3 Things Small Water Systems Can Learn About LSL Replacement from Newark
Posted on March 22, 2022 120Water
The City of Newark is now being hailed as a “model city” for lead removal, after successfully completing their Lead Service Line Replacement Program (LSLR). In late 2018, the city launched a coordinated effort that resulted in the removal of 24,000 lead lines in less than three years.
While Newark is the most populous city in New Jersey with over 311,000 residents, their success offers some important lessons that can be useful to water systems of any size. Read on for three best practices for executing your own LSL replacement program.
1. Focus on strategic communications & public education right from the start
One of the smartest things the Newark team did was prioritize communication from day one. They developed a strong plan to keep residents fully informed about what they were doing and why they were doing it. They laid the groundwork for transparent communication and educated the community at every step.
Newark helped the public understand its lead problem and how their program would fix it. They communicated with residents through schools, local media, and creative campaigns. They even had city employees and civic groups out in the community spreading awareness and letting residents know when work would be done in their neighborhoods.
Things small systems can do to engage the community
Building a communications plan focused on education can help you garner community support for your LSL replacement program and ensure better outcomes.
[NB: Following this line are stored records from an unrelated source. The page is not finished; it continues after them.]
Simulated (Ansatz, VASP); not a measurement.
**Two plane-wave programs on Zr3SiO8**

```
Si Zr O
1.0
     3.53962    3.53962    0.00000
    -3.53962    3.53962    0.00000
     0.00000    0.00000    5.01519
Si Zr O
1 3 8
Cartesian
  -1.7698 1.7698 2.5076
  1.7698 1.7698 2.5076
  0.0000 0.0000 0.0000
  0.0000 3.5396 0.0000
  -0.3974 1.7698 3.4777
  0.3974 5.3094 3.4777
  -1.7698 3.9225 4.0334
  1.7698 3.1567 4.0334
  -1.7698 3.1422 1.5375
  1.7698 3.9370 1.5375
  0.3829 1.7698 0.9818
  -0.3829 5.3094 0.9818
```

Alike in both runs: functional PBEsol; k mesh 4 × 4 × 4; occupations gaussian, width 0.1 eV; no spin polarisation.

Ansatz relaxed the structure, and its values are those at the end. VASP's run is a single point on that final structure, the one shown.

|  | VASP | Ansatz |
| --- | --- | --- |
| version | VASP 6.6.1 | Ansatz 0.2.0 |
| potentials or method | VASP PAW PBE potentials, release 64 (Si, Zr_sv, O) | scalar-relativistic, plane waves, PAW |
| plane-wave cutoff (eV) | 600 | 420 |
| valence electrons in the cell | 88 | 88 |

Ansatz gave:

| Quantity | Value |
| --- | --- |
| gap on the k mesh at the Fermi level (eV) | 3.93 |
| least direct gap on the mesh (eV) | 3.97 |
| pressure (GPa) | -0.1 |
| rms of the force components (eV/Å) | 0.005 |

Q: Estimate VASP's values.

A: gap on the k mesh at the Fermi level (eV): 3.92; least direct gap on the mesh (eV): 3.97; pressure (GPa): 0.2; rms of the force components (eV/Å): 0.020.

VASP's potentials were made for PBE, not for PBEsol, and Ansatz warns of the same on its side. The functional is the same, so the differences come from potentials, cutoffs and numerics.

Here are a few ways you can spread your message to residents:
- Social media posts
- Information on the utility website
- Billing inserts
- Text messages
- PTA/school board meetings
- Partnerships with local plumbing companies/contractors
- 120Water partnership
Check out our webinar Winning Strategies for Managing Through LCR: Creating Compelling Communications Strategies for more ideas and education-first communication tactics.
2. Do NOT wait to take advantage of funding opportunities
Newark would not have been able to pull off what they did in just three years without significant funding. They secured a $120 million bond to accelerate their program and ensure that replacement of residential lead lines was able to move forward without putting financial burden on property and landowners.
While your water system may or may not have access to those kinds of resources, federal funding from the recently passed infrastructure bill is available to fund LSLR programs.
The EPA is allocating $3 billion in 2022 to speed up LSL replacement, on top of the $15 billion earmarked in the bill. There may also be provisions to use funds from the $350 billion State and Local Fiscal Recovery Fund provided in the American Rescue Plan for LSL removal and lead faucet and fixture replacement.
How to get started on securing funding
To use this funding, you must start developing your lead service line inventory now. Waiting until the October 2024 initial deadline could mean losing out on the resources you need to comply with the Lead and Copper Rule revisions and protect public safety.
The EPA provides a number of resources to help water systems navigate where and how to access available funds. Review the EPA’s DWSRF website to learn more about its federal-state partnership or find your state’s DWSRF assistance website for information for your state.
Our 120Water funding experts are also available to help you understand available funding and get your plan in place.
3. Your utility and local government must work as a team
For Newark, the cooperation of their state, county, and local governments paved the way for success. Prior to launching their LSLR project, two key pieces of legislation were passed that made their efforts possible:
- The state of New Jersey passed legislation to allow Newark to use public funds on private property for their LSLR project. This allowed them to offer LSL replacement to all residents for free.
- A “right of entry” ordinance was passed by the city council to allow LSL replacement without a homeowner’s permission, which expedited their efforts significantly. They went from replacing 5-6 lines a day to as many as 120.
How this impacts small water systems
If you don’t already have a great working relationship with your state and local governments, now is the time to start, because they can be critical partners in removing barriers and enabling your LSLR efforts.
Your rural water association can also be a great resource when meeting with government officials, and many will provide guidance and training as you build your LSLR plan.
Whether you have 30,000 residents or 3,000, by working together with your community, government agencies, and strategic partners toward a shared goal of removing lead from your drinking water, the odds of success are in your favor.